Hello,
I have a question about the minimal granularity when trying to allocate GPU memory by cuMemcreate.
With my system, which is 3090 with CUDA 12,
I got the minimal allocation granularity of 2MB when I query with cuMemGetAllocationGranularity.
I wonder where this 2MB came from.
I suspect this might be the GPU huge-page size, but why isn’t the normal GPU page size such as 4KB?
Is there any way we can change this minimal allocation granularity?
Thxs
Hey, I’m also curious about the same. have you found out anything about it?
Hi @t-rprabhu
First of all, I couldn’t find any official comments on this question. However, I did come across some articles explaining this topic.
Inside the implementation of PyTorch, which is one of the state-of-the-art machine learning frameworks, there’s a component that utilizes CUDA Virtual Memory Management APIs.
This part of the code explains the CUDA VMM as follows:
“When we allocate a new segment, we allocate enough address space to map essentially the entire physical memory of the GPU (which is 256TiB of address space). However, we only map as much physical memory as is needed by the program at the moment. As more memory is requested, we add more physical memory to the segment. This can work at the granularity of GPU pages, which are currently 2MiB.”
I believe that 2MiB is the current page size for NVIDIA GPUs and manipulating memory at a granularity smaller than 2MiB is not possible at this time.

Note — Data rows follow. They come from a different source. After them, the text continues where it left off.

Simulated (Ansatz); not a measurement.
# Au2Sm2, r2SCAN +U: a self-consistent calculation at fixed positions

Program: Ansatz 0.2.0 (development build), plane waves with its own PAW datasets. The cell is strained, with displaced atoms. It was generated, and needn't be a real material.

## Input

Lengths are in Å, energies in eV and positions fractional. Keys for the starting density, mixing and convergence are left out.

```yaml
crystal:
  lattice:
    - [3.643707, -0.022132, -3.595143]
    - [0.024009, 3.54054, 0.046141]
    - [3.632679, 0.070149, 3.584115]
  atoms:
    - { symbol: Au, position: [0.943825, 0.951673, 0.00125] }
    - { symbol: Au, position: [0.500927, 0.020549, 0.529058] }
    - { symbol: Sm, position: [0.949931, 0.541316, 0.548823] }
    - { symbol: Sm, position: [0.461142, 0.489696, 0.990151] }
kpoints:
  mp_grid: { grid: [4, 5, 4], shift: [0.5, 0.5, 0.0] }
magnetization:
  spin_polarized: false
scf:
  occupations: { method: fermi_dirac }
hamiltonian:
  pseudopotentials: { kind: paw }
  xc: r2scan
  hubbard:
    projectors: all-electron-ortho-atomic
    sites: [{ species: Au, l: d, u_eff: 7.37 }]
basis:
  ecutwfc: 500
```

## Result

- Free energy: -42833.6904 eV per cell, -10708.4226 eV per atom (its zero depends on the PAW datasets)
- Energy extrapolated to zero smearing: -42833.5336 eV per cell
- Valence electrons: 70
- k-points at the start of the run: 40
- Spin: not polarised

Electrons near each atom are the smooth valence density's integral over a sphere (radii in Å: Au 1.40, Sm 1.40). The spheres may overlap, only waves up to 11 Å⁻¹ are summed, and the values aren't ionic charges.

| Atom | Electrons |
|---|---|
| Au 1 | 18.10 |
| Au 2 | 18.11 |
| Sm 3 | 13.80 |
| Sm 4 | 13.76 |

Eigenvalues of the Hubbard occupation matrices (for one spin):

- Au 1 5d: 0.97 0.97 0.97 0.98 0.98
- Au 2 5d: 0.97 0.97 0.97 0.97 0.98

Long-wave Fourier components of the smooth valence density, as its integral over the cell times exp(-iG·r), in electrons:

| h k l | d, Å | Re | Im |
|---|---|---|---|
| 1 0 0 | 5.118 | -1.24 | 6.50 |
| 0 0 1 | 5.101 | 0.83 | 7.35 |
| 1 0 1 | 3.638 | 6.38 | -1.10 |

I hope this information is helpful.
source of PyTorch: pytorch/c10/cuda/CUDACachingAllocator.cpp at main · pytorch/pytorch · GitHub
Thanks.
@woosungkang Thanks for speedy and helpful reply!
Hi, I have a question about allocation, for example, we have data a, and b, both are much smaller than the page size (2MiB), will these data be allocated to one same page, or will they occupy two separate 2MiB pages?
Thanks.
a page, mapped for one allocation, cannot also be mapped for another allocation.